Here at SKOS, I can use thousands of words to clarify my thoughts on a given topic. With so many characters at my disposal, blogging magic is a regular occurrence. However, on Twitter, I only have 140 characters to get my point across. This often leaves readers confused and, sometimes, scared and frightened.
So, as I did a few months ago, I am going to highlight some of my Twitter messages and explain them to all of you. Hero? No, I’m no hero. I’m just a man doing what he can to make the world a better place.
You’re welcome, people.
Chelsea’s wedding cost Bill & Hillary (Clinton) over $3 million. Gosh, that’s a lot of money for concealer. – Aug 2nd, 2010
Why this is funny and/or insightful: Because Chelsea Clinton, like her mother, is incredibly unattractive and requires lots and lots and lots of concealer.
MNight Shyamalan turns 40 today. In a surprising twist, his birthday cake will have some of those trick candles on it. – Aug 6th, 2010
Why this is funny and/or insightful: Because, while he has steered away from it in recent years, writer-director M. Night Shyamalan is famous for the plot twists at the end of his movies. And, in the realm of birthday surprises, nothing surpasses the “wait…these are trick candles!” twist when blowing out candles on your cake.
Ted Kennedy’s rolling over in his grave. I hope he doesn’t rise from the dead, steal a car and drive off a bridge. – Jan 19th, 2010
Why this is funny and/or insightful: One, Scott Brown, a Republican, had just won the 2010 U.S. Senate special election to serve the remainder of the term vacated by the death of ol’ Teddy.
Two, in 1969 Kennedy “accidentally” drove a car off a bridge and into water. He fled the scene, leaving behind a passenger, Mary Jo Kopechne, who was shown to have died from drowning and not from the impact of the accident. In short, at the minimum, Kennedy left her to die.
There’s at least one upside to having a cell phone on the fritz. There’s zero chance I’ll be on the receiving end of a Mel Gibson tirade. – Jul 15th, 2010
Why this is funny and/or insightful: Mel Gibson had recently been in the news after his girlfriend recorded two particularly-unflattering phone conversations between herself and Mel. My unreliable cell phone, as well as the fact I do not know Mr. Gibson, likely precluded me from receiving similar phone calls from him.
Giving Obama a Nobel (Prize) so soon is like telling a girl you love her on the first date. Where’s the mystery? Play it cool, Nobel committee. – Oct 9th, 2009
Why this is funny and/or insightful: Last year, Barack Obama won the Nobel Peace Prize despite the fact he had yet to do anything remotely worthy of winning it. He won for his potential to do things.
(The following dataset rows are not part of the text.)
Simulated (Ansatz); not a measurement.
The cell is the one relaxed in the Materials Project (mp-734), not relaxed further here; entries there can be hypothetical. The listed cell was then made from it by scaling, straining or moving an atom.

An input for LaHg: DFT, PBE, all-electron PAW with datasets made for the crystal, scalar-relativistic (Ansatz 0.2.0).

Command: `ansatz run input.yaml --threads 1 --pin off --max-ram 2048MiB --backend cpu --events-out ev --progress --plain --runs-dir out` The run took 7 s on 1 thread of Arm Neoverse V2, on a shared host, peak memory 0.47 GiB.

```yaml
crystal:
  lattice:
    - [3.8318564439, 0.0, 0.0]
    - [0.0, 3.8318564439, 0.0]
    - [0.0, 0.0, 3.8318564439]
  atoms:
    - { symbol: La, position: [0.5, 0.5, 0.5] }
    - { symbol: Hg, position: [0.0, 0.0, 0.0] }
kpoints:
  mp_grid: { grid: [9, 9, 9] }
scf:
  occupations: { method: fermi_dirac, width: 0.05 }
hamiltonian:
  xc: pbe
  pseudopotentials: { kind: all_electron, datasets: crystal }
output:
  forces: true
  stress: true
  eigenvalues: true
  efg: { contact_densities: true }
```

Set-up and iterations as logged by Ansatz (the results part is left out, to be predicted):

In short, the Nobel committee is filled with guys who introduce women to their parents on the first date.
In all seriousness, I do believe my cat, Smokey, could win American Idol. His song, Mow Mow Mow, would wow the judges. – Jan 12th, 2010
Why this is funny and/or insightful: Because, despite how horrible the contestants might be, there is no way a cat could win American Idol. Not even a cat as talented as mine.
That was a Great Dane on Oprah? Thank goodness. I thought I was seeing double. – Feb 23rd, 2010
Why this is funny and/or insightful: Because Oprah Winfrey is attractive in the same way Michelle Obama and Chelsea Clinton are “attractive.” Which is, to say, attractive not in the least bit.
A pparently, spicy foods can boost metabolism. This might explain why you never see overweight fire eaters. – Mar 5th, 2010
Why this is funny and/or insightful: Numerous health articles list “spicy foods” as an easy addition to the lifestyle of anyone wishing to naturally boost their metabolism. As my own evidence of this, I cited the fact I have never seen an overweight fire eater on any “circus” scene in television or movies. Think about it.
‘Wise men say only fools Russian.’ I am not quite sure what Elvis was trying to say here, but it sounds pretty profound. – Apr 6th, 2010
Why this is funny and/or insightful: The actual line is “only fools rush in.” However, as a child I thought the lyrics were “Russian.” And now, from this point forward, thanks to me, you will hear the same. [Insert evil laugh here]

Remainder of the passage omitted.